T Stock: Dividend and Growth Coming Together
If you asked me to pick one stock which is a good growth play and also provides a stable dividend income, AT&T Inc. (NYSE:T) stock is what I would choose. AT&T stock is a solid name when it comes to returning cash to investors. Yielding 5.2% on today’s stock price, this company has been increasing dividends every single year for the past 33 years.
The company’s most recent dividend increase was announced last month, when its board of directors approved a 2.1% hike in its quarterly dividend rate. With a quarterly dividend of $0.49 per share, the communications giant now pays out 84% of its free cash flow.
With a dividend yield of above five percent, AT&T is now one of the top companies on the S&P 500 that returns cash to investors. The average dividend yield for S&P 500 companies is just about two percent.
Now let’s talk about the company’s growth plan and what’s in store for investors in T stock if the company’s proposed merger with Time Warner Inc (NYSE:TWX) is approved. Since announcing the potential takeover of Time Warner for $85.4 billion last month, T stock decreased on concerns that this planned merger won’t get the regulatory approval. The deal is part of AT&T’s efforts to lead the next wave of innovation in converging media and communications industry. (Source: “AT&T, Time Warner shares dip with worries about deal clearance,” Reuters, October 24, 2016.)

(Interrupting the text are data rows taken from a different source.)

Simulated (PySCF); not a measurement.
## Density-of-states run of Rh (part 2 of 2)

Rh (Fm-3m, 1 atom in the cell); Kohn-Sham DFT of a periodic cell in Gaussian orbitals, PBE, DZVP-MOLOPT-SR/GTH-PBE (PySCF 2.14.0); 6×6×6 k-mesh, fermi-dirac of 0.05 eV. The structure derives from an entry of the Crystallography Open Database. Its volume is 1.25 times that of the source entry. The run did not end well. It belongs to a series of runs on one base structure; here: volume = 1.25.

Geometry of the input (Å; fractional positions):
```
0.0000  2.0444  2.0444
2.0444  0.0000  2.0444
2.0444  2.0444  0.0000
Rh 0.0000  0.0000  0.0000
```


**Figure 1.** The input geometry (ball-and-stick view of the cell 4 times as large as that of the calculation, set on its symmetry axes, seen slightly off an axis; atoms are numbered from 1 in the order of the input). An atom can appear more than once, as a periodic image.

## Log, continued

The combined entity would offer the world’s best premium content, with the networks to deliver it however customers want it. Time Warner is a global leader in creating premium content, has the largest film and TV studios in world, and possesses an unrivaled library of entertainment.
On the other hand, AT&T delivers a high-speed mobile Internet network covering nearly 380-million people and businesses across the U.S. and Mexico. In the U.S., AT&T provides high-speed Internet in 29 markets, with plans to expand to 56 metro areas in total. AT&T also offers its pay TV services in 11 Latin American countries.
For income investors, this deal should be great news. This strategic acquisition will broaden AT&T’s revenue pipeline with increasing possibilities of generating more cash for distribution. But this potential acquisition has also raised many concerns regarding the financing cost, which may consume more free cash flow from AT&T.
AT&T plans to fund the deal with 50% equity and 50% cash. Moody’s Corporation (NYSE:MCO) is expecting AT&T’s gross leverage to rise, making it tougher for the company to finance its debt unless it cuts spending.
“The deal’s financing costs will consume the majority of acquired free cash flow due to an incremental $2.3 billion in annual dividends and $1.3 billion in additional after-tax annual interest expense,” the rating agency said. (Source: “Moody’s places AT&T’s ratings on review for downgrade,” Moody’s, October 24, 2016.)
But we’re missing an important point here. The additional scale which AT&T will acquire after its merger with Time Warner will boost its growth potential and likely lower its requirements for taking on more debt.
Final Thoughts on T Stock
Irrespective of the pros and cons of the Time Warner deal, I think AT&T is one of the safest investments for long-term investors seeking a higher dividend yield. AT&T’s unique business model, good free cash flow generation, and reasonable dividend payout ratio support its ability to pay down its debt and dividend each quarter.
Despite its recent poor performance, AT&T stock is still up seven percent so far this year, surpassing the S&P 500’s 2.4% gains during this period. Combining these capital gains with hefty dividend payments, I think investors in T stock are in a good shape. For dividend investors, this is time to think strategic about T stock, as they definitely stand to gain if this merger is approved. On the flip side, AT&T is still going strong with its core business and expanding customer base.